Response to Comment 4. EPA has responded to this argument in its
response to Comment 4 on the March 18, 1999, notice of proposed
rulemaking.
Comment 5. The commenter argues that EPA's April 2000 proposal
``unlawfully extends'' the date by which the measures called for by
section 182(b) are required to be adopted and implemented ``by the
state of Missouri.'' The commenter states that transported pollution
does not affect the ability of states to adopt necessary local
measures, and that ``an extension of these implementation requirements
is not justified.''
Response to Comment 5. With respect to the extension of other
statutory deadlines for submittal of required measures, EPA addressed
this issue generally in response to Comment 7 on the March 18, 1999,
proposal. EPA explained in that response that an extension of an
attainment date does not extend other statutory deadlines. Although the
commenter does not identify the ``implementation requirements'' to
which it refers, EPA notes that, as explained in the April 17, 2000,
proposal, one of the criteria for granting an extension of the
attainment date under the attainment date extension policy is that
states must show that they will implement all adopted local measures as
expeditiously as practicable, ``but no later than'' the date by which
the upwind reductions are expected to be achieved (65 FR at 20409). As
EPA further explained in the April 3, 2001, supplemental proposal, all
of the local measures relied on by Missouri and Illinois for the
attainment demonstration are to be implemented no later than 2003 (66
FR at 17654). EPA catalogued the various moderate area control measures
which the states had already adopted and implemented in the March 18,
1999, proposal (64 FR at 13389). The remainder of the local controls
relied on in the attainment demonstration (for example, the regional
NOX controls for Missouri and Illinois sources) are to be
implemented by 2003. The new attainment date for the St. Louis area is
November 15, 2004, which, as explained in more detail elsewhere in this
final rulemaking and in the April 3, 2001, proposal (66 FR 17647), is
based on the implementation date for the upwind controls necessary for
attainment in the area. The implementation date for the local controls
is not dependent on the implementation date for upwind controls (except
that, as stated above, it cannot be any later than the upwind controls
implementation date). Therefore, the extension of the attainment date
does not, as argued by the commenter, extend the date for submission
and implementation of local controls. (See also EPA's responses to
comments in the Washington D.C., Greater Connecticut, Springfield,
Massachusetts, and Beaumont, Texas, rulemakings.)

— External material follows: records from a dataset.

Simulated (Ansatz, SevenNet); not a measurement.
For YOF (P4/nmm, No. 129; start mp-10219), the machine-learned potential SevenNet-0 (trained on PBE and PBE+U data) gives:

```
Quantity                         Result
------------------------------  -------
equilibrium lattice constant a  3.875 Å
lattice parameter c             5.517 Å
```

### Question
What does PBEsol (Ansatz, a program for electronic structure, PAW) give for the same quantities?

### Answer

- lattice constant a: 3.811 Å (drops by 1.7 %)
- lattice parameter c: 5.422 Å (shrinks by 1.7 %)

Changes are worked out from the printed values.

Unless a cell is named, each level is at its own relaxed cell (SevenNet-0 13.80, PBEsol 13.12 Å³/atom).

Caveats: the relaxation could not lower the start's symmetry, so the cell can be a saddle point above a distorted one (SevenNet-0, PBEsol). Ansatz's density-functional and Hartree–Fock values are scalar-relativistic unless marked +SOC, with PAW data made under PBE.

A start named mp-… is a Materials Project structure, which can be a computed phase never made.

III. Comments Received in Response to the April 3, 2001 (66 FR 17647),
Proposal
Comment 1. The commenter reiterates its belief that the proposal to
extend the attainment date would violate the Act, as pointed out in the
briefs filed in Sierra Club v. Browner, supra.
Response to Comment 1. EPA has responded to this comment elsewhere
in its Responses to Comments in this notice, and incorporates by
reference those responses.
Comment 2. The commenter argues that, if EPA had the authority to
extend attainment dates by eight years, this proposal would violate the
Act, because it constitutes unlawful retroactive rulemaking.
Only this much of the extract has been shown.